The Liberator

A hero’s journey leads an author to Regis

 

Author Alex Kershaw returns to Regis’ Northwest Denver campus on April 2 to talk about his Regis collaboration and his book,“The Liberator: One World War II Soldier’s 500-day Odyssey,” which spawned an upcoming Netflix series.

Alex Kershaw’s initial journey to Regis University’s Center for the Study of War Experience began with a single black-and-white image.

In the photo, a U.S. Army officer fires his pistol into the air while, in the background, bodies of German SS officers lay piled on the ground. It was April 29, 1945, and U.S. troops were liberating Dachau, the Nazi concentration camp outside Munich. The officer in the photo was warning his men to stop executing the German officers.

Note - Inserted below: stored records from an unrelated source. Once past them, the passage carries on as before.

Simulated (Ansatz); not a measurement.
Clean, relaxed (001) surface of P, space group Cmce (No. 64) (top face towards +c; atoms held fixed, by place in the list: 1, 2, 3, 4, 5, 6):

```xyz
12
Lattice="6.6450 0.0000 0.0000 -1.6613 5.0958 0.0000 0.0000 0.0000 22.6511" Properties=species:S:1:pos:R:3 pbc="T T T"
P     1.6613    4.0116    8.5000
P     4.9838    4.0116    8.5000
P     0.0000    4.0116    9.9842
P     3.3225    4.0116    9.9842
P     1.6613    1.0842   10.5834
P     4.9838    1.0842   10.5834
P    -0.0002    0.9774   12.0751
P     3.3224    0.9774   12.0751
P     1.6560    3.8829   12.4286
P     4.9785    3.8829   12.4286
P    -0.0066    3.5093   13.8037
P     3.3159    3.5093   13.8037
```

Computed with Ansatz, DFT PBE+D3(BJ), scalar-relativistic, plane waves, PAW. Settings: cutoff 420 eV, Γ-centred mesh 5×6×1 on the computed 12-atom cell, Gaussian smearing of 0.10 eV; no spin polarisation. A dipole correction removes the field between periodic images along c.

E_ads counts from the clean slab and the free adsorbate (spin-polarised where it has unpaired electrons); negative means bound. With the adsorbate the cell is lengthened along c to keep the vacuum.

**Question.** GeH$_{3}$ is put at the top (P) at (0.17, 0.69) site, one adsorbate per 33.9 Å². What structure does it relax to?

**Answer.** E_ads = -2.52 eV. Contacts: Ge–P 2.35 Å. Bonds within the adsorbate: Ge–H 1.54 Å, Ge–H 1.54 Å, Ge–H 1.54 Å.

It was around 2004, and Kershaw, a bestselling author of nonfiction books about World War II, was searching for the topic of his next book when he found the image. “I was looking at doing a story about the soldiers who liberated the camps,” Kershaw recalled. “I couldn’t find a way to do it.”

That startling image eventually led Kershaw to Regis.

The officer was Lt. Col. Felix Sparks, who commanded the company that liberated Dachau. After the war, Sparks moved to Colorado to attend law school and spent the rest of his life here, practicing law and serving one term as district attorney in Delta, Colo. He also was appointed to the Colorado Supreme Court. And, after serving as its commander for more than a decade, Sparks retired from the Colorado Army National Guard with the rank of brigadier general.

His story, told in Kershaw’s book “The Liberator,” follows Sparks from his first battle on the beaches of Sicily through 500 days of war, ending at the gates of Dachau. Along the way, Sparks’ 45th Infantry Division of the Seventh Army suffered massive casualties. Sparks lost his entire company — 230 men — at the Battle of Anzio in Italy, during some of the most intense combat of WWII. He also took part in the Battle of the Bulge, leading a division south into Germany while the largest battles raged in the north. In “The Liberator,” Kershaw chronicles in detail the extreme hardships Sparks endured in the final weeks of the war.

“Few men in World War II would endure so much loss and unrelenting violence and come out of it physically unscathed,” Kershaw wrote.

“Sparks was serious minded, a soldier’s soldier who led from the front,” said Dan Clayton, founding director of Regis’ Center for the Study of War Experience. “He’s a true American hero, no question.” Clayton also launched an undergraduate class at Regis, called Stories from Wartime, in which veterans and others affected by war share their personal stories. The class is now in its 25th year.

Clayton interviewed Sparks for many hours in 2001 for the center’s oral histories collection. The center collects and preserves interviews with veterans and civilians who have been involved with or changed by modern war. Sparks died in 2007 at age 90. 

Sparks’ story, as told in Kershaw’s book, caught Netflix’s attention: The streaming service is producing a four-part, animated series based on Kershaw’s book that stars Bradley James as Sparks. The series is due to premiere in April 2021.

Kershaw was able to listen to Clayton’s audio interviews with Sparks thanks to an introduction from Rick Crandall, the longtime moderator for Stories from Wartime on whose talk radio program Kershaw had appeared. “It was very helpful for me to have Dan hand me the interviews he did with Sparks,” Kershaw said. “It was important for the book.”

The collaboration was mutually beneficial: Kershaw has been returning as a Stories from Wartime guest speaker for more than a decade. And he was so impressed with the center’s work that he donated to it research materials, including hundreds of hours of audio interviews, collected while working on his first eight books (and promised Regis the materials from his ninth book, “The First Wave”).

Kershaw said his partnership with Regis made the University the perfect choice to house his research collection. “It’s been a great experience (attending the classes). I’ve always enjoyed the presentations,” Kershaw said. “It’s been a great delight to help support Regis. They were very supportive of me when I was working on ‘The Liberator.’ It was a great collaboration.”

Clayton, in turn, is thrilled to receive the research of a distinguished author. “This is a very big deal,” he said. “The center has acquired a really considerable reputation for the work it does collecting the memories of war veterans.”

As the 75th anniversary of the liberation of Dachau — and the end of World War II — approaches, Kershaw again returns to Regis to talk with students and the public about the Allied liberation of Europe. And to remember Felix Sparks.